The developed countries think that the biggest polluter in the world (China) is not restricted from polluting, and coming up fast is India also not restricted. This treaty is a pretty open attack on the west and capitalism (Boger, 2008).
The U.S. did not support the split between Annex I countries and others. Bush said of the treaty: “This is a challenge that requires a 100% effort; ours, and the rest of the worlds. The world's second-largest emitter of greenhouse gases is the People's Republic of China. Yet, China was entirely exempted from the requirements of the Kyoto Protocol. India and Germany are among the top emitters. Yet, India was also exempt from Kyoto ... America's unwillingness to embrace a flawed treaty should not be read by our friends and allies as any abdication of responsibility. To the contrary, my administration is committed to a leadership role on the issue of climate change ... Our approach must be consistent with the long-term goal of stabilizing greenhouse gas concentrations in the atmosphere” (Boger, 2008)

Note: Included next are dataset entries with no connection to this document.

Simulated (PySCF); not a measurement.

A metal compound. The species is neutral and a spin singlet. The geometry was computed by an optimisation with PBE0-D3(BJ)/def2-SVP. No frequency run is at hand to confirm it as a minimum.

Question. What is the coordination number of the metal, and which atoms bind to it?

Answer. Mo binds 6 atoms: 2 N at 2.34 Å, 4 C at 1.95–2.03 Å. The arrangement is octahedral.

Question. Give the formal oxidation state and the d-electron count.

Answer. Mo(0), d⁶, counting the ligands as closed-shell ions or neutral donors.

According to CBO, (2009) The Senate’s of united state concerns about developing country participation in the FCCC process were at least twofold.  First, they think that the developing will get more advantages for the industrial production. There was also the concern that U.S. manufacturing, and hence U.S. jobs, would move abroad to take advantage of relaxed environmental regulations there. Second, the Senate believed that an effective climate treaty absolutely required developing country participation.  They mentioned that large developing countries were rapidly increasing their emissions. As for example, some senators pointed out that by 2015 China will become the world’s leading producer of GHGs.
There also an economic concern of developed nations. President Bush claimed that the treaty requirements would harm the U.S. economy, leading to economic losses of $400 billion and costing 4.9 million jobs. Bush also objected to the exemption for developing nations(Larson, 2007) . The president’s decision brought heavy criticism from U.S. allies and environmental groups in the U.S. and around the world

Russia mentioned, “Kyoto protocol is established due to protect the environment from pollution. But it permits the developed countries to emit to achieve the goal of development. India uses coal as their primary energy and India’s growing consumption is perceived as a major future source of global warming. So why allow this burden on our economic growth? China produces cheap good due to low energy efficient technology which create economic losses to the developed countries” (Zavarzin, 1999).
But developing countries accept the Kyoto protocol, because developing countries increases their GDP without taking any measure to protect the environment (lin erda, 22007). These different perspectives are becoming more complex over time.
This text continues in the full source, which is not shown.